SpaceX: Testing the Raptor Vacuum Engine

Testing vacuum-optimised rocket engines on the ground poses formidable problems. To work efficiently in a vacuum, a rocket’s exhaust nozzle should expand the combustion gases to nearly zero pressure lest thrust be lost due to lateral expansion of the exhaust plume. But if a nozzle designed for vacuum operation is fired at sea level, ambient air will infiltrate the nozzle, causing “flow separation”, which can lead to vibration of the nozzle that can tear the engine apart. Some extreme remedies for this have been used, including firing engines in a vacuum chamber with steam injection used to condense the exhaust and remove it from the chamber. SpaceX is taking a different approach: exploiting the very high combustion chamber pressure of the Raptor engine to maintain sufficient pressure in the vacuum nozzle to avoid destructive oscillations.

3 Likes

"Smarter everyday ! "

I had no idea that the rocket engines functioned differently in space and in atmosphere.

On another note.
One thing that always perplexed me is that a rocket engine can push in a vacuum. It seems there is nothing to push off of.

Maybe the “aether” re-emergent…

The exhaust.

Physicists will start talking about Newton’s third law, but as an engineer I find it much more intuitive to think in terms of force vectors. Imagine a hollow pipe with caps on both ends. Fill the pipe with gas under high pressure, with the caps still on. The pressure of the gas pushes outward on the walls of the pipe and the end caps, but since the pressure is even, the force on any point is canceled by the force on the opposite point diametrically or end to end so there is no net force.

Now remove one end cap. The pressurised gas continues to push on the walls of the tube and the remaining cap, but since the gas is now free to flow out the missing cap, it exerts no force on that end. Thus, the force on the closed cap is unbalanced and that force will cause the pipe to accelerate in the direction of the closed end. The acceleration will continue until all the gas is released and the pressures inside and outside the pipe are equal.

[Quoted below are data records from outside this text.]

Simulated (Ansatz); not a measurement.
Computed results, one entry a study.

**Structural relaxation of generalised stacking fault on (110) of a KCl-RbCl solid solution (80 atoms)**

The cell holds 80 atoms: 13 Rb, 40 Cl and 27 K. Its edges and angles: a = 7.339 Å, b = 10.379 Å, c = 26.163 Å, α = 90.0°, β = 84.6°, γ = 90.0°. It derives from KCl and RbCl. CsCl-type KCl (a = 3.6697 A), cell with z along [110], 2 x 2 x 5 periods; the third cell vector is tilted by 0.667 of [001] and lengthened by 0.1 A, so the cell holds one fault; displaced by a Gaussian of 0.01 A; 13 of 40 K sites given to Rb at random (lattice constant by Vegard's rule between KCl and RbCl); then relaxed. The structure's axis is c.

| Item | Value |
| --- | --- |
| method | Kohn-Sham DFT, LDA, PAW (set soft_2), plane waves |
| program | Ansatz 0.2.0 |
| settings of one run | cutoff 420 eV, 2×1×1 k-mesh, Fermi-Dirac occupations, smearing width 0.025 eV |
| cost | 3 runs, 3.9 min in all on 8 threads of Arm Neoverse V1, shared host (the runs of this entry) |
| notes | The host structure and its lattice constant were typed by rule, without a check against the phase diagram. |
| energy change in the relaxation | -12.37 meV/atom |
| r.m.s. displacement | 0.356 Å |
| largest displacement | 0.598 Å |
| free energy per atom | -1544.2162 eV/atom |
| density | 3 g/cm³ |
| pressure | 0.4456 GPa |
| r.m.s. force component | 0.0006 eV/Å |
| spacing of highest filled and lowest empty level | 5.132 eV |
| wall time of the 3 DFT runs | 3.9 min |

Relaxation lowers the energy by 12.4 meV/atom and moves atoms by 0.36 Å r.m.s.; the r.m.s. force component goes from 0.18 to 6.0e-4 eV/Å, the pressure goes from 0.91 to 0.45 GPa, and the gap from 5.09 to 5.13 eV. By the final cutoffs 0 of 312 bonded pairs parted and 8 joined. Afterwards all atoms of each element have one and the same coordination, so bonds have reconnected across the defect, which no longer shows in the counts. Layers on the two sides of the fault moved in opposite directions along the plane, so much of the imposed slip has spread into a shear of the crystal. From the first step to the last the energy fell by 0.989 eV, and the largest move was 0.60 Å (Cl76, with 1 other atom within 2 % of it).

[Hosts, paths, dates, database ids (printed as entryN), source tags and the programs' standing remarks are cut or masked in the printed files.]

The only difference between this toy model and a rocket is that the rocket burns fuel inside the pipe to maintain a constant pressure so, as long as it continues to burn, it generates a constant force on the closed end. This is why rockets work, and it applies regardless of whether there is air or vacuum outside the open end. (Actually, a rocket is more efficient in vacuum because the pressure difference between the inside and outside will be greater.) All the rest is details.

If this explanation seems unclear, here’s another by Prof. Wernher von Woodpecker from Destination Moon.

3 Likes

The sad thing is that video could not be made today – total absence of Political Correctness. Maybe it has been “downhill all the way” since the 1950s?